Laying it all bare in regards to the Texas head coach.

Bob Levey

Right now, college football season is just days away and I should be excited about it starting, the way that I felt even after 5-7 and after the disappointments of 2011. I've always felt that way about football season, actually. Always.

And yet, there's no real excitement this year. I'm anxious. Agitated. Probably a little bit cynical and definitely snarky at times. On the purely fan side, I'm kind of an emotional wreck right now. The last three seasons have been really hard.

Right now, there's a tab open in my browser that links to Bill C's wonderful description of why we love college football and all I can see of it is the start of the title: "It's personal..."

This is somehow extraordinarily fitting as I attempt to craft a reply to a legitimate point about how it seems that it has become rather personal with Texas head coach Mack Brown right now.

I got called out for it in a well-meaning way today. This is my attempt at a response, at laying everything on the line from a purely emotional standpoint as a fan who lives this every day negotiating this weird space of being a professional fan with no access, a space I occupy in part because I don't want to be told what I can and can't write.

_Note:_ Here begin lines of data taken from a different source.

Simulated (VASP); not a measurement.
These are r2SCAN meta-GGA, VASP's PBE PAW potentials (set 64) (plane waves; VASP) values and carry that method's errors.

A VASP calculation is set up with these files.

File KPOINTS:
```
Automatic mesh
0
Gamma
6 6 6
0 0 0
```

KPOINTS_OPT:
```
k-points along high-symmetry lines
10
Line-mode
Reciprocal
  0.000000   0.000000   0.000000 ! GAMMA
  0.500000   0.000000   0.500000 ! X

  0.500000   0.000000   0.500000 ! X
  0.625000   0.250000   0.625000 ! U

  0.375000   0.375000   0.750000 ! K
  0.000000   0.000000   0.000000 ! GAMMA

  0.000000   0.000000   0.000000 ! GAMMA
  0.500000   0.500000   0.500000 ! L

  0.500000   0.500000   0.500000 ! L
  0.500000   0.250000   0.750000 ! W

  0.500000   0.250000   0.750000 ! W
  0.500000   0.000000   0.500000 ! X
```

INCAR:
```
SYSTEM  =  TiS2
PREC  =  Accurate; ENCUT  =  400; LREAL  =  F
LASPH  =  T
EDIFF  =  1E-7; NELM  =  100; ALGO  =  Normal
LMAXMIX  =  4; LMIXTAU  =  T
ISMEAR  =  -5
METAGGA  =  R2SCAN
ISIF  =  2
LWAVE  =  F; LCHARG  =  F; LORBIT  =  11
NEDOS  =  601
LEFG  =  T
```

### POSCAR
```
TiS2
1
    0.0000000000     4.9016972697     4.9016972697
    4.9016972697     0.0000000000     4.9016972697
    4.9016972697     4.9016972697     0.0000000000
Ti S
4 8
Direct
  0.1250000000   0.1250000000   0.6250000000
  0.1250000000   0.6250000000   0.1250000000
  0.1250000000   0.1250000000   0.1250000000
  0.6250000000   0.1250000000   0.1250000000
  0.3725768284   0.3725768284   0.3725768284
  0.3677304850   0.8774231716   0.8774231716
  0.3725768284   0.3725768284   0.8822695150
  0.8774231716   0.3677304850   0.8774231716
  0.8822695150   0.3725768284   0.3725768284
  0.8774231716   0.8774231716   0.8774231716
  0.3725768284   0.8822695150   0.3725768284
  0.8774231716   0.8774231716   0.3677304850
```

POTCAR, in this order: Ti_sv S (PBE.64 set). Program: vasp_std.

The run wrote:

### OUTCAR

Right now, Brown's consistent condescension to both media and fans makes me agitated. His unwillingness to admit what seems like an admitted truth about last season's team makes me agitated. His consistent discussion of how unfair the expectations are around here makes me agitated.

Here's how Brown described the expectations to Pat Forde of Yahoo Sports, who says that Brown "mildly chafes" at them:

I think Kirk Herbstreit said it best the other day," Brown said. "He said, ‘Texas is a 9-4 team being treated like a 6-6 team.' I think our standard is so high here that 9-4 is 6-6 in everybody's mind.

"It's funny that the 7-6 and the 8-5 teams are talking about how they're not sure who we are, and they're proud of their season. But that's this place and what we've become, and that's OK.

Mildly chafes being a generous description by Forde, who is selling the narrative of improvement and Mack Brown being back. He's playing nice, in other words. I'm not that interested in doing so at this point.

As always, too, that little "that's fair/that's OK" verbal tic means that Brown very much thinks the expectations are unfair.

But let's get real about this -- Texas fans aren't talking about this team like it went 6-6 last season, they're talking about it like a team that has gone under .500 in Big 12 play over the last three seasons and has lost to Kansas State for a whole decade almost and been blown out by Oklahoma two years in a row and fielded a defense that just admitted it quit last season.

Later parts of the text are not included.